Appellants improperly conflate these separate events -- a FedEx package sent in July 2008 and hearsay testimony regarding a conversation in January 2009 -- to support their arguments. But, Mr. Sharp's and Mr. Sadler's testimony is vague as to what type of document Mr. Shart said his wife prepared. In his trial declaration, Mr. Sharp recalled " a lengthy discourse [by Mr. Shart] about the bills sent to Wendy and all the work it had taken his wife, Elke Gordon Schardt, to prepare them (somewhere between days to months)." Sharp Decl. 4:21-23, Feb. 8, 2012 (ECF No. 35)(emphasis added). At trial, Mr. Sharp essentially reiterated this point, although he added that Mr. Shart had told him his " secretary, Marie" had also worked on them. Trial Tr. 151:7-10, April 26, 2012. Mr. Sadler's testimony was even more vague; he stated that Mr. Shart had told them " that Elke and his bookkeeper Marie had spent a long time working up the accountings." Sadler Decl. 4:4-5, Feb. 8, 2012 (ECF No. 36) (emphasis added).
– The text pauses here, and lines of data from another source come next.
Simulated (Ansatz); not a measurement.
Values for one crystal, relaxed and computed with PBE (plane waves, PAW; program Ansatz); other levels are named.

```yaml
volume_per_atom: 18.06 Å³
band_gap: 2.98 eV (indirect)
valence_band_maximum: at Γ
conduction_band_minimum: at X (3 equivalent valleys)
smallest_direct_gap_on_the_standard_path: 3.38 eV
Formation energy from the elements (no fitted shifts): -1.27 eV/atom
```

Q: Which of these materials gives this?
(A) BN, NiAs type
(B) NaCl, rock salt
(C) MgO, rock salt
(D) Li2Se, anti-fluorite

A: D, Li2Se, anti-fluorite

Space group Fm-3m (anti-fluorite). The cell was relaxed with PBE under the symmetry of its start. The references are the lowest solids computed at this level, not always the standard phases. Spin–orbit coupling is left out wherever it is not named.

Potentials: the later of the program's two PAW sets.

It is clear that this hearsay testimony reflects slightly differing versions of the same conversation with Mr. Shart on January 8, 2009, but it is so vague and contradictory as to be unhelpful. One witness recalled Mr. Shart saying that his wife had been involved with billings, while the other remembered Mr. Shart saying she had worked on accountings, a significant difference in this case. Both mentioned that " Marie" was also involved, although Mr. Sadler identified her as Mr. Shart's secretary, while Mr. Sharp believed she was his bookkeeper. The record reflects that Ms. Schardt employed a women named Marie as her assistant in California, but there is no evidence that Marie had any involvement in these matters between July 2008 and January 2009.

Further, there is other evidence regarding who prepared the billings, as opposed to accountings, that squarely contradicts Mr. Sharp's and Mr. Sadler's testimony. Ms. Haig did not begin to receive monthly billings from Greystone until July 2008. Those billings came from Susan Rhea, who was Greystone's bookkeeper throughout this period. Ms. Haig testified to having numerous discussions with Ms. Rhea in 2008 about them. Indeed, in her December 26, 2008 letter, Ms. Haig wrote to Mr. Shart that, " I looked through my files and the only details of billings that I have received have been for the current year 2008, which Susan prepared." Ms. Haig's trial declaration is consistent with this statement; all the billings that she received came from Greystone's bookkeeper. The record below supports a conclusion that Ms. Schardt did not prepare any billings.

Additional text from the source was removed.